I understand how an ISO number affects the film sensitivity or a digital image, but I'm curious where did the numbers come from? How come we talk about ISO 100, 200, 400, and so on instead of ISO 1, 2, 4 or some other arbitrary sequence of numbers that indicates the relative differences?
Answer
Let's start with a magical history tour: when the the system we've inherited as linear ISO speed designations (the former ASA speeds) was developed, 25-speed film was pretty cutting-edge, high-speed stuff. Kodak's Panatomic X (the "X" was for "extra high speed" -- and it was ASA 160) was still the stuff of science fiction. There were at least two 25-speed films (and one that was slower than 25 when exposed and developed for continuous tone) on the market at the tail end of the Age of Silver, all from Kodak: Ektar 25 (later sold under the name Kodacolor Royal Gold 25), Kodachrome 25 and Kodak Technical Pan, which was generally shot at 16 or 20 for continuous tone black and white. A scale based on multiples of 100 might seem arbitrary, but what you're seeing is the tail end of a lot of technological advancement. It would not have been unheard of to use a film with a speed of 6 in the early days.
The speed of a film was determined by a standard process. The film was exposed to a scene with a known luminance range, then developed (in a standard developing chemical at a standard dilution for a standard amount of time at a standard temperature) to attain a standard contrast (density) range on the negative or transparency. That, of course, meant exposing the film for different lengths of times and at different apertures so that the developed image would eventually fall into the standard contrast range.
The contrast curve of the film was then examined to determine the amount of light required to make the minimum visible contrast difference between unexposed film (the fog density) and the darkest dark that was actually recorded. It is that amount of light (or, rather, the inverse of that amount -- 1/amount) measured in now-obsolete non-metric units, that determined the film's speed.
The process hasn't changed a lot. The calculations (for film) now involve a lot of conversion constants so that measurements made using current standard units closely match the speeds that would have been calculated using the older methodologies. You can't just obsolete all of the existing cameras and light meters on a whim, you know. And the results are rounded to the nearest standard film speed (based on the familiar 1/3 stop scale -- 100, 125, 160, 200, 250, 320,...).

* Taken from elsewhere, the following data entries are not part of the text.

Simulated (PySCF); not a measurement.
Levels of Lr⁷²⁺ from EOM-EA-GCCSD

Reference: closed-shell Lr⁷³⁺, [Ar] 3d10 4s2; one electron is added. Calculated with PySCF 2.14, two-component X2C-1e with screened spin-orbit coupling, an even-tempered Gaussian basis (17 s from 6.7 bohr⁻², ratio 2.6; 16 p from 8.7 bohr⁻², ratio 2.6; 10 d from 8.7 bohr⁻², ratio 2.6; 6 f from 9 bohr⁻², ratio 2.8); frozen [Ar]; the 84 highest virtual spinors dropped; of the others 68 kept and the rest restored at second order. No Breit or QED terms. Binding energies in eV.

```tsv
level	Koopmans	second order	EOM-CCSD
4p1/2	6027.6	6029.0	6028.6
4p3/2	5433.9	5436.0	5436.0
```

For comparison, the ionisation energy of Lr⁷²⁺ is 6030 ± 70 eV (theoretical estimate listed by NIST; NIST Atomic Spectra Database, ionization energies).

Digital "film speeds" are calculated to adjust which data are used from the recorded data set, and match the exposure values (aperture and shutter speed) that you would have used had you been using film of that speed. The camera may do all kinds of mathematical trickery to increase or reduce the apparent contrast range when producing a JPEG to give a particular character to their "film", and may (depending on the camera) do a bit of analogue amplifying and bit-shifting in producing "raw" output as well.
I hope this comes close enough for government work -- I'd really prefer to avoid posting a bunch of graphs and equations if I can.